Home > Reviews > Live Reviews > 15/04/2010 | Joan Armatrading – The Anvil, Basingstoke
It seems almost immoral to review an artist who has been making music longer than you’ve been alive. From acoustic, to pop, to blues and now rock, Joan Armatrading is back on the road to reaffirm why she is one of the most renowned UK singer-songwriters in the female league. Tonight she’s back with the launch of her latest release This Charming Life, an album which reads like an ode to Hendrix. Electric guitar in hand, Joan rips through her new songs, with riffs and guitar shredding that Led Zeppelin would have been proud to have composed. You’d think with 20 odd albums, an Ivor Novello award, a plethora of nominations for varying genres, an MBE and an ability to sell out gigs 38 years after the release of her debut album Whatever’s For Us that Joan could sit back, satisfied she’s made a success. Yet tonight her humbling presence and meander into the category of rock, shows that Joan still oozes endless passion for her music.
This unwavering enthusiasm is apparent in the offering of old songs. She may have been playing Show Some Emotion and The Weakness In Me for more years than she can count, yet still she diversifies each song from its original format, adding new twists to old tracks and punching them with raw emotion from start to end. Meanwhile new song This Charming Life reads like an updated version of I’m Lucky, whilst Heading Back To New York City ensures a faultless influx in her latest genre. She jokes before Best Dress On that ‘you’ll be singing by the end of this one’ and yet true as her word, within minutes the audience embrace it as an instant classic.

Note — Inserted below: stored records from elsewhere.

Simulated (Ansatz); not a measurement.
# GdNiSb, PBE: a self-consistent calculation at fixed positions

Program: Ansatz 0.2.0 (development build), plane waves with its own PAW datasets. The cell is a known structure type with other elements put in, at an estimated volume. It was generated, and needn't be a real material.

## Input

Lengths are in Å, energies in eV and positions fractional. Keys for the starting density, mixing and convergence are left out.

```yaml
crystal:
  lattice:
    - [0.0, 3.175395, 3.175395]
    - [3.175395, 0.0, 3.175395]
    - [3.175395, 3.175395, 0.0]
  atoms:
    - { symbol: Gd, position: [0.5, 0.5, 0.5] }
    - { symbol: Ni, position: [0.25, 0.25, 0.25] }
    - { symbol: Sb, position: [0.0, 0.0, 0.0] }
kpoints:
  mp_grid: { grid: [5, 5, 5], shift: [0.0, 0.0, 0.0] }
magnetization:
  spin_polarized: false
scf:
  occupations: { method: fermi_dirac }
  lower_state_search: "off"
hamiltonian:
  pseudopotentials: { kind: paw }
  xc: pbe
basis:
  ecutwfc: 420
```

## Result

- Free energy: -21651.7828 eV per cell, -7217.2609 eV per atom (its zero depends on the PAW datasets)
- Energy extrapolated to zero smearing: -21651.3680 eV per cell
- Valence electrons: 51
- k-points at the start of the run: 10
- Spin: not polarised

All it takes to solidify the performance is a rendition of Promises which opens likes Guns N’ Roses Welcome To The Jungle before transforming into the Sex Pistols God Save The Queen only with more soulful vocals. After this it’s clear Joan can command any style she turns her hand to, an acoustic jazzed up version on Love And Affection merely confirming the old as impressive, as the new. Whilst the crowd waving version of All The Way From America and the pumped up Me Myself I might have once been the stand out tracks of a gig, tonight they simply act as cement to the accolade building bricks of the new tracks. Whilst the audience lose themselves in the finale Willow it’s clear Joan hasn’t lost her ability to make music worthy of every possible award on the planet.